I found the camping area the officer had mentioned. It was as he described, a flat area, an outhouse, a trash can, and that's the whole thing. There was a truck idling off to one side. Should I stay here tonight, or should I keep going? I intended to do another 30 km or so, but I got such a late start, maybe I could make that up tomorrow.
Suddenly, the wind kicked up and snow began to fall. Already wearing everything I had, I started shivering. OK, I better set up camp.
The ground wasn't merely rocky, it was composed entirely of rocks. I couldn't stake out the tent, so I set big rocks over the corners and hoped that would hold. Managed to get my tent erected in the lee of a big pile of rocks and dragged my stuff in. Valeria would have to stay outside.
With all my clothes still on, and also in my sleeping bag, I was still just a little cold, but not horribly uncomfortable. It was already late, and since the sun never goes down, it wouldn't be getting much colder. I'd be OK.
About half an hour later, I felt something wet. What is that? I looked down. There was a stream running through my tent.
I unzipped my tent and peeked outside. The snow was melting on contact with the ground, and since the ground was all rocks, it wasn't absorbing any of the water. There was no dry place around big enough for a tent. On top of that, the big rocks weren't doing a good job holding out the tent, and the sides kept brushing against my face. I looked across the lot at the outhouse. It was about 2.5 meters squared. I bet I could sleep in there...
At 11:00 at night, I packed up everything, including a few damp articles, and moved into the outhouse for the night. It had gotten even colder outside. I tried my best to lay everything out to dry, hoping that it would stay above freezing inside the outhouse. I locked the door. If someone knocked, I could always step outside for a minute while they used it. But there's no way I'm going to stay in my tent, cold and wet when it's below freezing outside. That’s a slam-dunk for hypothermia. Lucky me, the cold temperature meant the outhouse had no odor at all.
A trucker would later tell me I was far from the first to do this.
I woke up to a knock on the door at 9:00 AM.
"Uh, just a minute!" It took me more than one minute, but I put on some shoes, cleared a path to the toilet, and walked out. There was no one there. "Hello?" The truck was still idling on the other side of the lot. I guess he left the engine on to keep warm? I walked around to the other side of the outhouse and found a small RV parked behind it, only about the size of a van.

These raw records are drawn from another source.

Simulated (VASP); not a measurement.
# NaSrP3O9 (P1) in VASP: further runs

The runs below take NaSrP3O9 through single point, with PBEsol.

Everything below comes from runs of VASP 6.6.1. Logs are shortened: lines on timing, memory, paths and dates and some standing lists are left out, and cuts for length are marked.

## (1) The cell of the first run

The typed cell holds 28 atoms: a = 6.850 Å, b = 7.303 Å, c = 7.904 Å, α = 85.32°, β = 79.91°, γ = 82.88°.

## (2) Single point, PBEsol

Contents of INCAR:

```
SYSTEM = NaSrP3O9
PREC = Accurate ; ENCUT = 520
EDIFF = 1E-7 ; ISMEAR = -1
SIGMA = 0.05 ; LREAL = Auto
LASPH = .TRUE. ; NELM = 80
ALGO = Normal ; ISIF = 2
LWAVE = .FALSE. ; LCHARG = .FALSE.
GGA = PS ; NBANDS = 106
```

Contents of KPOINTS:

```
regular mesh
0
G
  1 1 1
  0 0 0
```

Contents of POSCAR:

A friendly German woman opened the door. "Are you on a bicycle?"
"Yes. Sorry if I kept you from using the outhouse.”
“Did you sleep in there last night?”
"Would you like to come inside?"
Bernd and Sabine are a German couple from the Black Forest who had spent the last year and a half driving their small motor home from Cape Horn to Deadhorse, AK. I managed to run into them only 100 km before they finished! They put my wet shoes next to the heater vent inside their RV and fed me a muffin and hot tea. We talked for at least an hour about where they'd been and where I'd be going. To think I'm trying to go around the world in the time it took them to do two continents, and I'm on a bike!
"We zig-zagged the whole way," Bernd explained, "and we never travel far in one day. We want to see things, go hiking, ride bikes, so we spend most of the day not in the car. We probably drove 60,000 km on this trip so far."
I'm only doing 52,200 km to cover the entire planet. I might be underestimating, or maybe they get around! After this, they were going to their daughter's wedding, and then they planned to travel some more. The fact that they hadn't gotten sick of it - or each other! - says a lot about them, I think.
After I'd warmed up, they sent me on my way with a map of the Dalton Highway, complete with more places like this to camp. I thanked them and told them I hoped to see them again on their way back down (especially if there are more muffins involved). By the time I got Valeria loaded up, they were gone. Their voyage would be completed in only a couple hours. Congratulations to them!
The road was thankfully clear of snow, so I only had to deal with crappy pavement, not ice or slush. It wasn't much warmer than it had been the night before. I kept on every layer I had for most of the day. I was almost glad that today was almost all uphill, because otherwise, I might not have stayed warm enough.
The most intimidating thing about the Brooks Range is that I could see it 150 km away! Bernd and Sabine had told me that the road is never too steep, and I knew it creates a weather barrier. On the other side, it would be nearly 10 C warmer. I eagerly pedaled on.
For those that are into Game of Thrones, I was sure I was going to see wildlings out here. Atigun Pass was The Wall, and I was north of it. In my head, I started calling the Brooks Range "The Frostfangs."
Late in the day, just as I was approaching one of the last passes, the sun came out! The temperature must have risen almost 7 C in only about half an hour, and the sunshine added onto that turned the whole day around. I pulled over and set Valeria down to take off a layer. Almost immediately, a truck pulled over.
"You alright? You doin' OK?"
"Yeah, just stopped to take off a layer. Glad it's getting warmer!"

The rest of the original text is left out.